Now, many are facing errors like "unable to find load diffusion model nodes". This is due to the older version of ComfyUI you are running into machine. Just switch to ComfyUI Manager and click "Update ComfyUI".
3. Into the Load diffusion model node, load the Flux model, then select the usual "fp8_e5m2" or "fp8_e4m3fn" if getting out-of-memory errors. The default option is the "fp16" version for high-end GPUs.
4. Select the downloaded clip models from the "Dual Clip loader" node. Lower VRAM users should choose the fp8 version (but will impact the image quality) and higher VRAM users can choose the fp8 or fp16 version.
Put your positive prompts. Remember, there is no negative prompt box. So, you need to handle that from positive prompts by inputting the detailed prompts.
5. Recommended settings you need to choose:
For Flux Schnell-
- Sampling Method: Euler
- Steps: 1-4
- Dimensions: 1024 by 1024
- CFG: 1-2
For Flux Dev-
- Sampling Method: Euler
- Steps: 20-50
- Dimensions: 1024 by 1024
- CFG: 3.5
Generated using Flux Dev model |
Generated using Flux Schnell model |
Prompt used for both models: black forest toast spelling out the words 'TASTY', tasty, food photography, dynamic shot
The output has real detailing with all sprinkles making it more realistic. The shining effect on the sauce made it more of a professional shot. Using Flux Dev we got at the first attempt what we were expecting, but for Flux Schnell we ran thrice to get the perfect result.
To get random prompt ideas, you can try our pompt generator to generate Stable Diffusion prompts.
This time for testing, we ran Flux Dev and Flux Schnell model on NVIDIA RTX4060Ti with 16GB VRAM. The generation time was 1 min 31 seconds (fp 16bit) and 50 seconds(fp8 bit).
Now, let's try something with human faces.
Generated using Flux Schnell model |
Prompt used: a beautiful asian model, teal colored short hair, wearing transparent glasses, red lipstick, professional makeup, night life, professional photoshoot, 32k
Amazing, the face looks very realistic having professional lighting and high detailing added to it. The hair is really managed, with every fine detail. Look into her eyes having neutral shining effects.
The flux model has understood the context and added the nice busy lifestyle. The blurred light background is out of focus giving the simple touch of a cityscape urban theme.
Again, let's test something with prompt adherence using Flux Dev model.
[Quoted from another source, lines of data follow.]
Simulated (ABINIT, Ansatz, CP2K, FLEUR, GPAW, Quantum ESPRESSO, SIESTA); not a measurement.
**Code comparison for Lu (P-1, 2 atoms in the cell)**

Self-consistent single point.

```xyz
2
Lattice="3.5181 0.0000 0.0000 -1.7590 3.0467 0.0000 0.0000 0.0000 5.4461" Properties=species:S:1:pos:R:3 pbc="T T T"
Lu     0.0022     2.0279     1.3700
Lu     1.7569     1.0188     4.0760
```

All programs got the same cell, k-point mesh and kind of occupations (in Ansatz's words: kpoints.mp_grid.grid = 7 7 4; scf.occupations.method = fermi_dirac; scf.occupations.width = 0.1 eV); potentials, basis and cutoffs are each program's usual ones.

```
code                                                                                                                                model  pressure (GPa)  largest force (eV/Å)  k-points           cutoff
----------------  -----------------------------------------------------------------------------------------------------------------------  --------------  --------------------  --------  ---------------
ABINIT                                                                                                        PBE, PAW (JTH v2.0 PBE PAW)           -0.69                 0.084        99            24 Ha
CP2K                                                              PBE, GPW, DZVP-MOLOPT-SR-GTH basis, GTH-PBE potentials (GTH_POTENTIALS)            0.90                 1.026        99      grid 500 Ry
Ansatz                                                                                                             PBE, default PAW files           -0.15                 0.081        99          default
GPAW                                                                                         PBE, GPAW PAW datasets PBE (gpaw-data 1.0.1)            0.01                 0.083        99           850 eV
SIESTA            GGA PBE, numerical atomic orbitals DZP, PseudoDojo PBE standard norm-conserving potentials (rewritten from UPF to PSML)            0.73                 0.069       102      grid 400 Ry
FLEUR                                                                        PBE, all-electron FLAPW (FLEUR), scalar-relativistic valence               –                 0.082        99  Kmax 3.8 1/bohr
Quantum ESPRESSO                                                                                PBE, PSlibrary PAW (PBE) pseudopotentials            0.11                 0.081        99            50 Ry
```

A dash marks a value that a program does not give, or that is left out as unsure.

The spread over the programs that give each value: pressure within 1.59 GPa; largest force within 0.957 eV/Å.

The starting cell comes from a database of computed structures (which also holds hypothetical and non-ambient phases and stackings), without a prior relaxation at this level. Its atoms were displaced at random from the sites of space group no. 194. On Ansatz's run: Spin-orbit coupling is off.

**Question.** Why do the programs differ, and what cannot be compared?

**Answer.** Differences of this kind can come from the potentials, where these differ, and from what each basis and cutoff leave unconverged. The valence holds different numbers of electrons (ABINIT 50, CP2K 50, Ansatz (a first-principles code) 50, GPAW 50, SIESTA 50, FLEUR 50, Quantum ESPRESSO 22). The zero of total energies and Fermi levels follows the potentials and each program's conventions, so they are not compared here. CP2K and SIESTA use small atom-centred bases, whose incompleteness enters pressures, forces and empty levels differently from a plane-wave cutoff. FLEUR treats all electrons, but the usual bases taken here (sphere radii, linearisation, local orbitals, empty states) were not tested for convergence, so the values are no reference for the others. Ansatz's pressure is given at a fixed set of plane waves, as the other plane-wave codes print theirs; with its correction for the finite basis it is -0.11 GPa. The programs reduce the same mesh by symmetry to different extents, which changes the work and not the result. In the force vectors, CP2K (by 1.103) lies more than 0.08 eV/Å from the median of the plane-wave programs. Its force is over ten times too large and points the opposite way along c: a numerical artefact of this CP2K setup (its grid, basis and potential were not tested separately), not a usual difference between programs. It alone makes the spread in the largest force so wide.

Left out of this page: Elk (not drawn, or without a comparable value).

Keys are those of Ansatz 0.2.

Generated using Flux Dev model |
Prompt used: a tiny astronaut hatching from an egg on the moon
Let's try something like complicated typography.
Generated using Flux dev model |
Prompt used: a robotic machine with text label "FLUX" holding a sign board painted with text "I don't like Negatives"
Interestingly, as confirmed on the official page the results were more refined in the Flux Dev model than the Flux Schnell.
The prompt understanding, prompt adherence, typography, and scene complexity with detailing are great when compared with other older diffusion-based models.
2. Image-To-Image:
First of all, to work with the respective workflow you must update your ComfyUI from the ComfyUI Manager by clicking on "Update ComfyUI". This will avoid any errors.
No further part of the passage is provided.